A team of computer scientists at Princeton University’s Visual AI Lab has developed a method to detect biases in sets of images and visual patterns. The method relies on an open-source tool to flag potential and clearly existing biases in images that are used to train AI systems, such as those that enable automated credit services and courtroom sentencing programs.

The tool specifically allows data set creators and users to correct issues of visual underrepresentation or stereotypical portrayals before image collections are used to train computer vision models.

Engineers use large sets of images, or compilations of images, that are collected from online sources to develop computer vision, which allows computers to recognize people, objects, and actions. Data sets are foundational to computer vision, meaning that the images that reflect societal or other stereotypes and biases can severely (and detrimentally) influence computer vision models.


In one data set, REVISE uncovered a potential gender bias in images containing people (red boxes) and organs (blue boxes). Analyzing the distribution of inferred 3D distances between the person and the organ showed that males tended to be featured as actually playing the instrument, whereas females were often merely in the same space as the instrument. Courtesy of the Princeton researchers.
The new, tool-based method complements a related advance, in which members of the Princeton Visual AI Lab published a comparison of existing methods for preventing biases in computer vision models. The publication included a proposal for a new, more effective approach to bias mitigation, using statistical methods to inspect a data set for potential biases and underrepresentation along object-, geography-, and gender-based dimensions.

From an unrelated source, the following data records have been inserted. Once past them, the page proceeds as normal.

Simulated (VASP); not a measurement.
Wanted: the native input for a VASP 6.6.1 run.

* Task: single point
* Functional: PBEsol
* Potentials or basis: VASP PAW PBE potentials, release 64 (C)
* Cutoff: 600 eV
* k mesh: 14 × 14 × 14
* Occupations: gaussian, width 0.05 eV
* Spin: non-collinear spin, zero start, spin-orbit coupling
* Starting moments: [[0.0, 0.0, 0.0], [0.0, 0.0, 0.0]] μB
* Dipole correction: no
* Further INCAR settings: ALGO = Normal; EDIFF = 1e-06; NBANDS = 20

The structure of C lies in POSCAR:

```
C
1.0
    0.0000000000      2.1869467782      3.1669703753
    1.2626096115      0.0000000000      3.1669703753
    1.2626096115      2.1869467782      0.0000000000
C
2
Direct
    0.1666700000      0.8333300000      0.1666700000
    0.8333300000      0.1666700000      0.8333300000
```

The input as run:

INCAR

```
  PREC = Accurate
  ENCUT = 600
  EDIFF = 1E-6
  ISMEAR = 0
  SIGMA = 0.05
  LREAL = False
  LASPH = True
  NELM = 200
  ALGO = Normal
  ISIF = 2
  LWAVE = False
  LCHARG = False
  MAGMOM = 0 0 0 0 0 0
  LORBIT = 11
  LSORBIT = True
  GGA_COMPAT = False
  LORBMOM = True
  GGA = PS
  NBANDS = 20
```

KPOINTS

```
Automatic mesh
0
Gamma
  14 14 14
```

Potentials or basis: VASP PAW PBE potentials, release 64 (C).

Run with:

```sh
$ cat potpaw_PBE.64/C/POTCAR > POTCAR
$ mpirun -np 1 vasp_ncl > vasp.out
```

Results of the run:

The tool, known as REVISE (REvealing VIsual BiaSEs), uses existing image annotations and quantifiable, discernible measurements (such as object count, co-occurrence of objects and people, and country of origin) to reveal patterns that differ from median distributions.

An example that occurred in a tested data set involved REVISE showing that images including people and flowers differed between males and females. Males more often appeared with flowers in ceremonial and meeting settings; females more often appeared in staged settings and paintings.

“Data set collection practices in computer science haven’t been scrutinized that thoroughly until recently,” study coauthor Angelina Wang said. Images are often scraped from the internet, and it is not always common knowledge that certain images are components of data sets, she said.

Scientists from the Princeton Visual AI Lab presented the approach, itself based on earlier work describing filtering and balancing a data set’s images in a way that required user direction, at the European Conference on Computer Vision this summer.

The work was supported in part by the U.S. National Science Foundation (NSF), Google Cloud, and a Yang Family Innovation Research Grant awarded by the Princeton School of Engineering and Applied Science.